Sarah Maldoror Retrospective | Programme

Known predominantly for the most militant dimension of her cinema, associated with the struggles against colonialism, Sarah Maldoror (1929-2020) is the author of a multifaceted oeuvre, determinant to the affirmation of a black culture, that, remaining mostly unknown, assumes particular relevance in the Portuguese context, for its connection to our colonial past. Hence the importance of this first almost complete retrospective of her work.

Daughter of a Guadeloupean father and French mother, Sarah Ducados was born in the South of France and adopted the pseudonym Maldoror in homage to Lautréamont, the author of Les Chants de Maldoror. Before dedicating herself to cinema, she co-founded Les Griots in 1956, the first Parisian theatre company composed exclusively of black actors, and it was at the core of the magazine Présence Africaine that she met Mário Pinto de Andrade, Angolan poet and founder of MPLA, whom she would marry, and the writer Aimé Césaire, who would become pivotal for her work. Motivated by Chris Marker, with whom she later collaborated, she studied cinema in Moscow and from there went on to Algiers, where she was assistant director in fundamental titles in anti-colonial cinema, such as Festival Panafricain d’Alger (1969), by William Klein.

Maldoror directed her first and best-known fictions then. Openly denouncing the violence of the Portuguese colonial system with unusual sensibility, Monangambée (1969) and Sambizanga (1973) fall under that lineage. Des Fusils pour Banta (1970), a feature film considered lost, and the documentaries she directed in Cape Verde and Guinea-Bissau, after their respective independences, complete a cycle.

The voice, the writing and the figure of Aimé Césaire span all of Maldoror’s body of work, as do other poets (and politicians) determinant to the affirmation of Blackness, the cultural, political and social movement that promoted a black culture associated with anti-colonialism, marxism and Pan-Africanism, to which Maldoror’s cinema gives expression. The Colombian artist Ana Mercedes Hoyos ends the extensive gallery of artists of different areas that Maldoror portrayed through the decades, such as René Depestre, Wifredo Lam, Miró or Louis Aragon.
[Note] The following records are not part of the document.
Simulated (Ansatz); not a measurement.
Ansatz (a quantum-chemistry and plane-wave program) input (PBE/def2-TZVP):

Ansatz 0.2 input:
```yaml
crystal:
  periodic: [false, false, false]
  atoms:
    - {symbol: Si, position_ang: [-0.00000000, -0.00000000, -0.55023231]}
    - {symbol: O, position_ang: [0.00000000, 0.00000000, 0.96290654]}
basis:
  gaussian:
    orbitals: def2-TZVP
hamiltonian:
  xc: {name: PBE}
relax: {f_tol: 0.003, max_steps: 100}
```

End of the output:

From her first films to the many portraits of artists, or the reports and fictions she directed for television, we encounter a great coherence of themes and shapes, a political poetry that undoes cultural settings crystalised on behalf of a freedom of surrealist inspiration, in which she criticises racism and questions the history of slavery and colonialism, the role of women, or the possibilities of art. A cinema practice as a means of poetic research that materialises in a work of transnational vocation, and continuous effort of cultural resistance.